Luther expands on that in the Large Catechism, highlighting the need for good government, and that in this Petition we are praying for it and for the welfare of those who govern:
It is also necessary that we spend our days in peace and quiet among the people with whom we live and have dealings in daily business and conversation and all sorts of doings … In short, this petition applies both to the household and also to the neighborly or civil relationship and government. … There is, indeed, the greatest need to pray for earthly authority and government. By them, most of all, God preserves for us our daily bread and all the comforts of this life. … For where there are dissension, strife, and war, there the daily bread is already taken away or is at least hindered.
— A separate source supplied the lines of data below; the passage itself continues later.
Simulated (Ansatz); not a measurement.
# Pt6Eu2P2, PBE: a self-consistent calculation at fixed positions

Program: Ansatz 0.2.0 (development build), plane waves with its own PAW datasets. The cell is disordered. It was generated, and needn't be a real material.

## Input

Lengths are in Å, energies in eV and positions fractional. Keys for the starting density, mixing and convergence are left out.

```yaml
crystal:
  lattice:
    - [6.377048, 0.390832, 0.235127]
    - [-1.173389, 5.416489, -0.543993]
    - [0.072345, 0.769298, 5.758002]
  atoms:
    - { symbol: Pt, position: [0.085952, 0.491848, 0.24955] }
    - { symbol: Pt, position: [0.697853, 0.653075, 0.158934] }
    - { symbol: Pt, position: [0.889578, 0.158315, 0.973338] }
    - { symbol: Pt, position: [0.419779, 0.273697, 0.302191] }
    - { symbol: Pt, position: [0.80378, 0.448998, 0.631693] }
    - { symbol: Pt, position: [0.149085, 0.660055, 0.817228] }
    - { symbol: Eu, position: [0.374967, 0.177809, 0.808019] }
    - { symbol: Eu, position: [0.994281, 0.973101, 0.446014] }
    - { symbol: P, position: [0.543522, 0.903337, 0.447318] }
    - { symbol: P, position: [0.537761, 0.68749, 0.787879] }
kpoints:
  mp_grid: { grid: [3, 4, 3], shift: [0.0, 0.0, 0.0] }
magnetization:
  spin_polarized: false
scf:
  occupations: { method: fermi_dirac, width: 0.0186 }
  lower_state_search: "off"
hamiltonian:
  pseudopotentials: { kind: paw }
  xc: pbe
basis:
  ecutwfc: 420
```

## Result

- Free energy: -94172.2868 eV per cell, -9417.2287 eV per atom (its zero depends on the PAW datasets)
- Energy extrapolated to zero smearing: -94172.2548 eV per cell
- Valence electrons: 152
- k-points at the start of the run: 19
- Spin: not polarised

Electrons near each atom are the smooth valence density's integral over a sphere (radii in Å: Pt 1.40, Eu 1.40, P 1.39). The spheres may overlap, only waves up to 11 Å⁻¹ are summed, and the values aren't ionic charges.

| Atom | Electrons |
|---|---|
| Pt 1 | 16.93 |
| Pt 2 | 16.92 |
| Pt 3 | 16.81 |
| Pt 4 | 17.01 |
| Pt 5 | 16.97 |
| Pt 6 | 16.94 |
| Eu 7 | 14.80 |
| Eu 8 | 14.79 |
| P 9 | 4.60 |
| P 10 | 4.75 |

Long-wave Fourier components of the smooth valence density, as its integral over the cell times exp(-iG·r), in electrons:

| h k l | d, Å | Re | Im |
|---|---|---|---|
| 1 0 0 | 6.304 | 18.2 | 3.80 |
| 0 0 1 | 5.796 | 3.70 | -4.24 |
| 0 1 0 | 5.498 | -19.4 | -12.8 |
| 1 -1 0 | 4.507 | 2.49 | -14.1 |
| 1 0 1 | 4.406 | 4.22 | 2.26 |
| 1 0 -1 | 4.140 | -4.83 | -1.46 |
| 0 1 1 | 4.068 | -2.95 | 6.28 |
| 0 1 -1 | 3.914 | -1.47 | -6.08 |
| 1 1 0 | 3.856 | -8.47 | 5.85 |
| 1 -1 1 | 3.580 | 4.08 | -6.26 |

Luther further says, “But this petition is especially directed also against our chief enemy, the devil. For all his thought and desire is to deprive us of all that we have from God or to hinder it. He is not satisfied to obstruct and destroy spiritual government … He also prevents and hinders the stability of all government and honorable, peaceable relations on earth” (Concordia, pp. 443, 444).
Among the great, cherished traditions of the American republic is our fondness for complaining about the government. No matter who is in office, we complain about the government, and about those who govern. By the time of the Prophet Elijah, the unified kingdom of Israel had already been divided in two, a northern kingdom still called Israel, and Judah, the southern kingdom, which included Jerusalem. First Kings, chapter 15, tells that Abijam became king of Judah in the eighteenth year of King Jeroboam of Israel. Abijam “walked in all the sins that his father did before him” (1 Ki 15:3) and he reigned only three years. His son Asa succeeded him as king of Judah, and Asa reigned 41 years, doing “what was right in the eyes of the LORD, as David his father had done” (v. 11). On the other hand, the northern kingdom had a series of kings who “did what was evil in the sight of the LORD”: Nadab, Baasha, Elah, Zimri, Omri, and Ahab. Some reigned a short time, especially Zimri, who was king of Israel for all of seven days; others had long reigns. Ahab, the most wicked, had the longest reign, 24 years. There was no guarantee that a wicked king would have a short reign, or that a good and godly king would have a long reign.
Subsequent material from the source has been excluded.